There’s a bakery outlet near me that sells “bird bread.”
9 am and they just left. A family of fifteen. Talk about ANIMALS! By the end of the meal, they’d knocked a tray to the ground, there was food everywhere, and 2 of the kids were pooping in the bushes. And they didn’t even pay!! I turned my back for a minute and they’d run off. I’d try to catch them, but 6 ladies just walked in, there’s a group of 7 due any minute, and a party of 16 this afternoon. You’d think they’d have the courtesy to call in a reservation. But of course not. They are TURKEYS after all.

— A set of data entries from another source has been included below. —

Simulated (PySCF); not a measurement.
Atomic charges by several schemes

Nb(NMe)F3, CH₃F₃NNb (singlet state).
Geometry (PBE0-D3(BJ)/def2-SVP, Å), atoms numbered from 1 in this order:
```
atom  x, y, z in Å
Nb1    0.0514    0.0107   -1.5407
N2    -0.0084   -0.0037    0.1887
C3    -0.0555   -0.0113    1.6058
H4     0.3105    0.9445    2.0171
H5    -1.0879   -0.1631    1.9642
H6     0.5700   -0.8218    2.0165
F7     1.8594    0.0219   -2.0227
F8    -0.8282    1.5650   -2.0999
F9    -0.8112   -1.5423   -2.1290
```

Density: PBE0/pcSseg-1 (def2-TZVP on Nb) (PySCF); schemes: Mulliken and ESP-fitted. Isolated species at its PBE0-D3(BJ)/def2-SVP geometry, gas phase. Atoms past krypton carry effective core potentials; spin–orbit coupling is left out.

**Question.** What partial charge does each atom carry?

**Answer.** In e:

When some people buy a new house they inherit a lawn mower, or even furniture. But when we moved in, we got a whole flock of wild turkeys. The Dole House – our new home – sits atop a hill (Dole Mountain), overlooking a salt marsh, a portion of the Portland Trails hiking system and an Audubon refuge. And YES it is lovely. As the turkeys can attest. B/c daily, like clockwork, they make their way across the land & busy intersections to feast, roost, and do their turkey business in our yard.
These bird sandwiches have become an increasing point of fascination for our entire family. They’re so engrossing, in fact, that we now adjourn upstairs, or to the kitchen, for a good ole dose of (what we term) Turkey TV. All four of us – five including the dog – stand pressed against the windows gazing out in wonder at the prehistoric beasts littering our yard.
Each & every morning, and sometimes noon & night, I restock the buffet. We have twelve feeders. Several of them are empty w/in an hour or two of being filled.
So we’ve also taken to tossing them seed directly when they show up, much like chicken farmers.
I cannot tell you how funny it is, watching full-grown turkeys hustle up the hill towards us like domesticated pets. They’ve grown so accustomed to the routine, they barely even flinch when the dog comes out. They just keep boogie-ing round the yard on their turkey stilts. Keeping step w/ the sunflower seeds. Vacuuming up every morsel. And fighting.
That’s right. FIGHTING. I’d heard of turkey jerky, but never jerky turkeys. The mommas and babies, you can’t help but go Awwwwww.. but some of the bigger ones are just plain awful.
If I weren’t utterly opposed to firearms, I’d be out there shopping for Thanksgiving. Let’s face it. Turkeys are not the cutest most cuddly birds to begin with. Unless you’re an amorous turkey I’d be hard-pressed to find one appealing. But it’s even harder feeling the love for a big ass bird who’s pecking his much smaller sibling over some free grain. Especially when that trough of freedom overflows 7 days a week w/out fail. Listen up mean turkeys! You better get sweet, and soon, or we might be pulling out the mayo.